I think it's safe to say Apple has proved that wrong three times.
When they switched from Motorola to Power, then from Power to Intel, and latest from Intel to Arm.
If necessary software will be quickly modified, or it will run well enough on compatibility layers.

The switch can happen very fast for new hardware. The old systems may stay around for a while, but the previous CPU architecture can be fazed out very quickly in new systems. Apple has proven that.

[–] vzq@lemmy.blahaj.zone 3 points 1 year ago* (last edited 1 year ago) (1 children)

Apples advantage is that it controls the whole stack from silicon to App Store. That’s a problem for all sorts of reasons, but here they can use that power to implement the shift in a way that minimally impact the users.

Keep in mind that M1 it’s not just an ARM CPU. It’s an ARM CPU that has specially designed features that make Intel compatibility fast. Rosetta 2 is a marvel of technology, but it would run like crap on anything that does not have Intel memory model emulation in hardware.
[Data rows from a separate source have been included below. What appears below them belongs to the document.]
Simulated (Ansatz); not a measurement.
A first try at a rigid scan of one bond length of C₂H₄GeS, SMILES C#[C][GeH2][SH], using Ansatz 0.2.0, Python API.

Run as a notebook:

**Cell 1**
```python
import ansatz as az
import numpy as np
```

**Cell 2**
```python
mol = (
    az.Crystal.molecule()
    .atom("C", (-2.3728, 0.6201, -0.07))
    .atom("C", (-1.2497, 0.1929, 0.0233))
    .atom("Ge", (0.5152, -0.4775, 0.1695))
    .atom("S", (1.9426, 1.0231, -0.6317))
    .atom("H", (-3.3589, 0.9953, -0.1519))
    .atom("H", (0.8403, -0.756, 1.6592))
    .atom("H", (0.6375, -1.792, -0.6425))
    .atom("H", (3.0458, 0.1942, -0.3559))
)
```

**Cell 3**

If you are in a position where

  1. Old binaries have to keep running indefinitely (ie the entire windows market) and
  2. You have to buy regular ARM chips from a regular supplier without special x86 emulation support features

things are looking quite a bit less rosy for you.

[–] Buffalox@lemmy.world 4 points 1 year ago

from silicon to App Store.

Not ther case from Motorola to Power or Power to X86. Very similar software infrastructure to what PC's have, with lots and lots of 3rd party software vendors.